Why ‘Mario’ on iPhone Makes Sense for Nintendo
Nintendo has dropped a bombshell that perfectly embodies the old saying, “If you can’t beat ‘em, join ‘em.” For years the company has resisted bringing Mario, Zelda, Pokémon, and other franchises to smartphones and tablets, focusing instead on its own hardware. That hasn’t been working out financially in recent years, prompting analysts and shareholders to urge Nintendo to bring its titles to the mobile space. At long last, Nintendo has conceded. That’s right, Mario is coming to iPhone.
The best part for fans is that Nintendo is entering into mobile gaming in a really smart way, thanks to a deal with the mobile game company DeNA.
The Nintendo/DeNA partnership
According to the deal, Nintendo and DeNA will co-develop mobile games starring Nintendo characters, while the rest of the company will continue its primary focus on making games for Wii U and Nintendo 3DS.

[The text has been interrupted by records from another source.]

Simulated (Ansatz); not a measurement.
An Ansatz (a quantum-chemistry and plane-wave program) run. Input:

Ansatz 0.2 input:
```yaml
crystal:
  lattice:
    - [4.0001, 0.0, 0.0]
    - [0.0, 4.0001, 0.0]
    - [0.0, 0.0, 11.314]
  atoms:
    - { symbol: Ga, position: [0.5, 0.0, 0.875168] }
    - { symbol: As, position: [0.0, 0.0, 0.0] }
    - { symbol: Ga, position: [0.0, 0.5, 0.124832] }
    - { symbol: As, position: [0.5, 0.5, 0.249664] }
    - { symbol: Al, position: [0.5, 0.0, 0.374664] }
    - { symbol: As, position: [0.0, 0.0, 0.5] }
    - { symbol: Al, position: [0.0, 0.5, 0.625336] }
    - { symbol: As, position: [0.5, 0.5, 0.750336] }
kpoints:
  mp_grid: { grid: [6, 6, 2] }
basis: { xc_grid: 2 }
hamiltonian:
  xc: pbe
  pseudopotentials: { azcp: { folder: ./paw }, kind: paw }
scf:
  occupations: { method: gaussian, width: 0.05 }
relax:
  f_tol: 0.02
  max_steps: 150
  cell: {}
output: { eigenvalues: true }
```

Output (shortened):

Another part of the DeNA deal includes both companies buying $181.5 million worth of stock in each other. This amounts to Nintendo gaining a 10% share in DeNA and DeNA gaining a 1.24% share in Nintendo.
At a press conference in Tokyo to announce the partnership, Nintendo president Satoru Iwata said, “This collaboration will create the best prospects for both DeNA and Nintendo. As for which Nintendo IP will be used, we do not intend to make any exceptions. Potentially, any Nintendo IP could be used in our smart device software.”
These mobile Nintendo games will not be ports of existing games. DeNA said in a statement, “To ensure the quality of game experience that consumers expect from this alliance of Nintendo and DeNA, only new original games optimized for smart device functionality will be created, rather than porting games created specifically for the Wii U home console or the Nintendo 3DS portable system.”
The last pice of the DeNA partnership is a membership program that will be accessible from mobile devices and PCs, as well as Nintendo’s hardware. It’s set to launch this fall. No other details are available yet, but Nintendo has long struggled with is its online features when compared to Microsoft and Sony. This, too, could be a step in the right direction for the company.
Why this is a smart move for Nintendo
This is a smart move because the deal offers the best of both worlds for Nintendo. The company gets to tap into (and profit from) the mobile gaming industry without putting too many resources into it. Meanwhile, DeNA has been massively successful in mobile gaming and knows the market well.
Also, Nintendo could use the boost. Over the years, mobile gaming has risen in popularity and chipped away at Nintendo’s bottom line. Just look at the sales of Nintendo’s handheld gaming devices before and after the arrival of mobile gaming. The Nintendo DS — first released in 2004, well before the rise of mobile games — sold about 154 million units in its lifetime. Sales of the Nintendo 3DS, which was released during the mobile gaming surge in 2011, has sold about 50 million units and looks unlikely to come anywhere near its predecessor’s sales.
In other words, Nintendo had no choice but to make changes. It’s too early to know if Nintendo franchises are in good hands with DeNA, but as long as Nintendo continues to focus on making games for its own hardware, fans will have little room to complain.
As for the future, Iwata also said at the press conference that the company is working on new hardware of its own. The device, currently codenamed NX, is “new hardware with a brand new concept.” It’s unclear if the NX will be a console or a handheld device, or some combination of both. Iwata said Nintendo will release more information about NX next year.